Basic Theorems Regarding Nowhere Dense Sets in a Topological Space
Basic Theorems Regarding Nowhere Dense Sets in a Topological Space
Recall from the Dense and Nowhere Dense Sets in a Topological Space page that if $(X, \tau)$ is a topological space then a set $A \subseteq X$ is said to be nowhere dense if:
(1)\begin{align} \quad \mathrm{int}(\bar{A}) = \emptyset \end{align}
We will now look at some basic theorems regarding nowhere dense sets in topological spaces.
Theorem 1: Let $(X, \tau)$ be a topological space and let $A$ be a nowhere dense subset of $X$. If $B \subseteq A$ then $B$ is nowhere dense in $X$. |
- Proof: Suppose that $A$ is nowhere dense in $X$. Then $\mathrm{int} (\bar{A}) = \emptyset$.
- Let $B \subseteq A$ and suppose that $\mathrm{int} (\bar{B}) \neq \emptyset$. Then let $x \in \mathrm{int}(\bar{B})$.
- Since $B \subseteq A$ we have that $\bar{B} \subseteq \bar{A}$ by the one of the theorems on the Basic Theorems Regarding the Closure of Sets in a Topological Space.

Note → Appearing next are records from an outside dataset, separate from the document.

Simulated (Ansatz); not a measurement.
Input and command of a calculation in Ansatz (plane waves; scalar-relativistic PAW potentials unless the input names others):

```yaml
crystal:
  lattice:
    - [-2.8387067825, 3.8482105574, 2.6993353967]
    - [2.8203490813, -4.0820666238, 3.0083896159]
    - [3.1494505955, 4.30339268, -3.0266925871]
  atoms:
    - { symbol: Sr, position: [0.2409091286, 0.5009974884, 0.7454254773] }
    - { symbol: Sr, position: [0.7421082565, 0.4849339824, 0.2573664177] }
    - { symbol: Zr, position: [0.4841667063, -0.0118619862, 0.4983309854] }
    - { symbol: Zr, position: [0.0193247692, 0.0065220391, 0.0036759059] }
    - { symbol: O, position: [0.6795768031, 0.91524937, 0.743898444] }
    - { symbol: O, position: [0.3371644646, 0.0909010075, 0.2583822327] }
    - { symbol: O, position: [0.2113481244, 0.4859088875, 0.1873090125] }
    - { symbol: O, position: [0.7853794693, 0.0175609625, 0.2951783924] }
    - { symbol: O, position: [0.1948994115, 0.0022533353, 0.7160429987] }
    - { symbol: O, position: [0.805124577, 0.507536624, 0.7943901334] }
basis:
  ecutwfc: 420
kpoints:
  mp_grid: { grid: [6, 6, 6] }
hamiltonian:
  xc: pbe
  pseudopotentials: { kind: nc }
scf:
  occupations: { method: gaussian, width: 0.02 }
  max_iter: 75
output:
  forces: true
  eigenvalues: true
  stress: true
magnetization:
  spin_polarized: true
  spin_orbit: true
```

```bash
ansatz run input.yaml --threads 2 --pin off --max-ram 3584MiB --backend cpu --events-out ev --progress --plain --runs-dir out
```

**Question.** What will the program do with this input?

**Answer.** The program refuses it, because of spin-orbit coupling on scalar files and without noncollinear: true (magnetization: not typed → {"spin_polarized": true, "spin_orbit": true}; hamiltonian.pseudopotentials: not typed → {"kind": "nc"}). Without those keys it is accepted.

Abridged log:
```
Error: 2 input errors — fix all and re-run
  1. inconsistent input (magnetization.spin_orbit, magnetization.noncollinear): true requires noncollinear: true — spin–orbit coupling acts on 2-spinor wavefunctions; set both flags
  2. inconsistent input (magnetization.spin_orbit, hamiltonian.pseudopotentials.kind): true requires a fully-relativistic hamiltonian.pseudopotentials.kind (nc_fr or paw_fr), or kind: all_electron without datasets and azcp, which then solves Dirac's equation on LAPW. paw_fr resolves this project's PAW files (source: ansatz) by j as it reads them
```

- But since $\bar{B} \subseteq \bar{A}$, we have that $\mathrm{int}(\bar{B}) \subseteq \mathrm{int} (\bar{A})$ by one of the theorems on the Basic Theorems Regarding the Interior Points of Sets in a Topological Space page.
- So $x \in \mathrm{int}(\bar{A})$ which contradicts $A$ being nowhere dense in $X$.
- Thus $\mathrm{int} (\bar{B}) = \emptyset$, i.e., $B \subseteq A$ is also a nowhere dense set in $X$. $\blacksquare$
Theorem 2: Let $(X, \tau)$ be a topological space and let $A$ be a nowhere dense subset of $X$. Then $\bar{A}$ is nowhere dense in $X$. |
- Let $A$ be a nowhere dense subset of $X$. Then $\mathrm{int} (\bar{A}) = \emptyset$. But $\bar{\bar{A}} = \bar{A}$, so $\mathrm{int} (\bar{\bar{A}}) = \emptyset$ which shows that $\bar{A}$ is nowhere dense in $X$. $\blacksquare$
Theorem 3: Let $(X, \tau)$ be a topological space and let $\{ A_1, A_2, ..., A_n \}$ be a finite collection of nowhere dense subsets of $X$. Then $\displaystyle{A = \bigcup_{i=1}^{n} A_i}$ is nowhere dense in $X$. |
- Proof: Suppose that $\{ A_1, A_2, ..., A_n \}$ is a finite collection on nowhere dense subsets of $X$. Then $\mathrm{int}(\bar{A_i}) = \emptyset$ for all $i \in \{1, 2, ..., n \}$.
- Suppose that $\displaystyle{A = \bigcup_{i=1}^{n} A_i}$ is not nowhere dense in $X$. Then:
\begin{align} \quad \mathrm{int} \left( \overline{\bigcup_{i=1}^{n} A_i} \right ) \neq \emptyset \\ \end{align}
- But:
\begin{align} \quad \emptyset \neq \mathrm{int} \left ( \overline{\bigcup_{i=1}^{n} A_i} \right) = \mathrm{int} \left ( \bigcup_{i=1}^{n} \bar{A_i} \right ) \subseteq \bigcup_{i=1}^{n} \mathrm{int} (\bar{A_i}) \end{align}
- But $\mathrm{int} (\bar{A_i}) = \emptyset$ for all $i \in \{1, 2, ..., n \}$, so the inclusion above is a contradiction.
- Hence if $\{A_1, A_2, ..., A_n \}$ is a finite collection of nowhere dense subsets of $X$, then $\displaystyle{\mathrm{int}(\bar{A_i}) = \emptyset}$.